While Franco himself was fairly dismissive of the film (as can be seen on the interview with him included here), The Demons is one of his most impressively lush looking films – very much in keeping with the late Sixties efforts like The Bloody Judge and Justine. Always a filmmaker who knew how to stretch a low budget, here he creates a genuinely sumptuous looking film from limited resources. The costumes and sets certainly look as though they belong in a costlier film, and his eye for locations pays off here (like many of his films, this was shot in Portugal). And while the emphasis of the film is clearly on sex and horror, Franco still manages to find room to explore interesting ideas that tie in with his own filmic fixations. The hypocrisy of religious leaders and followers is a major theme here – it’s clear that neither the corrupt Jeffries nor the smug Lady De Winter actually believes any of their victims to be actual witches, and express surprise when that turns out to be the case – instead, they are consolidating their own positions, fulfilling their own desires (Lady De Winter wants to use the girls to fulfil her own sexual needs, while Jeffries is motivated by both power and lust) and treating the lower orders as little more than puppets in their own little games. There’s a lot of class power at play here, and the film has a subplot about the coming invasion of England by William of Orange that will sweep out the old guard who are clinging desperately on to their own power.
It’s interesting that in this film, the witches are not just actual witches, but also possess genuine supernatural power. They are not innocent of the accusations and have the power to destroy their enemies (in crude but effective moments, Margaret’s kiss reduces several characters to skeletons), yet you get the idea that Franco still doesn’t see them as evil – they are certainly not the villain of the piece.
But let’s not get too caught up in the socio-political. Essentially, The Demons is a cracking slice of salaciously sleazy horror. The extensive – almost continual – nudity, sex and torture scenes would probably seem excessive to viewers unfamiliar with both Franco and Euro cinema of the time, and it certainly qualifies the film as softcore porn as much as horror, but in truth, that was a combination that created some of the most interesting films of the 1970s, be they by Franco, Jean Rollin or other filmmakers. The lack of restraint on display here is refreshing and you have to appreciate the sense of liberation that filmmakers of the time must’ve had. The torture scenes, it must be said, are rather tame – at least if we compare them with the atrocities shown in Mark of the Devil. The acts of torture are certainly brutal enough, but Franco isn’t going for realistic pain here – clamps on nipples are clearly not making contact and there is no emphasis on mutilation. The flesh in this film is to be savoured, not destroyed. Nevertheless, their presence in this release shows how far we’ve come in censorship terms – the film was banned by the BBFC on original release and until recently, the scenes of nipple abuse and torture of naked girls would certainly have fallen foul of the censor’s rules on sexual violence.

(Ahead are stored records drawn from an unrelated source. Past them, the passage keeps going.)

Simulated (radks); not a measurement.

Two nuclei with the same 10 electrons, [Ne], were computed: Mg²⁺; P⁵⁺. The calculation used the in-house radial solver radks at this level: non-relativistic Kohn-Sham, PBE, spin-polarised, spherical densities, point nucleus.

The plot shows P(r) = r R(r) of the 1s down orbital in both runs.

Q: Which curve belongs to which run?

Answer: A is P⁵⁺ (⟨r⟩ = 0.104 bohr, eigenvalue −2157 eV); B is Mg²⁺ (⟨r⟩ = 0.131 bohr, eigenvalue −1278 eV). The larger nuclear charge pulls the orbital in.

And that flesh, belonging to Franco stalwarts Libert and Nicholls mostly, but also displayed fetchingly by Field – is certainly easy on the eye. Nicholls, in particular, impresses with her switch from wholesome innocent to sexually voracious witch, while Field is both sexy and sinister as the film’s primary villain. Franco had a genuine knack for softcore erotica (his hardcore films, on the other hand, are oddly unerotic) and it is on full display here.
The Demons is not one of the Franco films that his supporters often cite as a classic, but it probably deserves some re-evaluation. While far from perfect, it’s a consistently entertaining, intriguing film with a glorious psych-prog score by Jean-Bernard Raiteux that should be up there with the famed Vampyros Lesbos soundtrack in every groovester’s record collection.
The new Nucleus release of the film is a lovingly restored version that is probably as definitive an edition as you could hope for. As well as the fully uncut 118-minute French version, there is an 88-minute English dub, along with six minutes of outtakes, alternative opening credits, the afore-mentioned interview with Franco and a featurette with Stephen Thrower. It comes packaged with the original UK Go Video cover – a deliriously crude (in all senses of the word) bit of nostalgia.